ADAMS, JOHN (1735-1826), jurist and senator, of New England (q.v.), trained to the law at the province's own inns of court and returned by his native circuit to the Commonwealth's Senate at intervals through the last three decades of the last century. He made his name first as counsel rather than as a legislator, arguing, in a series of provincial causes this contributor's colleagues in the law still cite for the clarity of their reasoning rather than for any particular generosity of temper in their author, the standing of the New England fisheries against the enumeration duties of the Navigation System (q.v.) — causes he lost, on the whole, rather more often than he won, a record his own private letters attribute with some asperity to the bench rather than to the argument.
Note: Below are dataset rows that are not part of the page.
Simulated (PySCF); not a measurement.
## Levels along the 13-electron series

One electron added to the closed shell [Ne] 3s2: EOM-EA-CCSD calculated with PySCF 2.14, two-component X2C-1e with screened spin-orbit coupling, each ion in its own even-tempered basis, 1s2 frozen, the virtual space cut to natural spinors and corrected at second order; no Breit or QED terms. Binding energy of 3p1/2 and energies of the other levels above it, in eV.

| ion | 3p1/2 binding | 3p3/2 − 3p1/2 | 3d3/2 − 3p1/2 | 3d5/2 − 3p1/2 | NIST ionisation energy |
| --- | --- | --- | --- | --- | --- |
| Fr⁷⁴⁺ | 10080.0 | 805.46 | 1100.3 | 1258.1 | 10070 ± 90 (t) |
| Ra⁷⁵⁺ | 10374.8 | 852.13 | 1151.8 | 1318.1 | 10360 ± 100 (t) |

His more durable contribution was made after he left active practice: a series of pamphlets and, latterly, a single substantial treatise comparing the constitutional arrangements of the Second Frame (q.v.) and the Third Frame (q.v.) province by province, weighing the merits of binding provincial instruction against the freer practice the cable and the Third Frame between them made possible. The treatise found no great popular readership at its printing, its argument being addressed rather to the Senate's own committee rooms than to the general subscriber, but it is still consulted, on this contributor's own enquiry among the Rota's clerks, by every committee charged with drafting an amendment to the Frame's provincial articles, which is as much practical influence as most constitutional writing of that decade can fairly claim to have kept.
He sat in the Senate himself for two further terms in his sixties, chiefly on the Committee of the Plantations, was not by his own or any other account a notably persuasive speaker on the floor, and retired finally to his own farm in New England, where he died in 1826, a jurist of solid reputation whose name this Commonwealth keeps, so far as it keeps it at all, on the strength of a treatise rather more read by committee clerks than by the wider public it was nominally addressed to. (E. H. V.)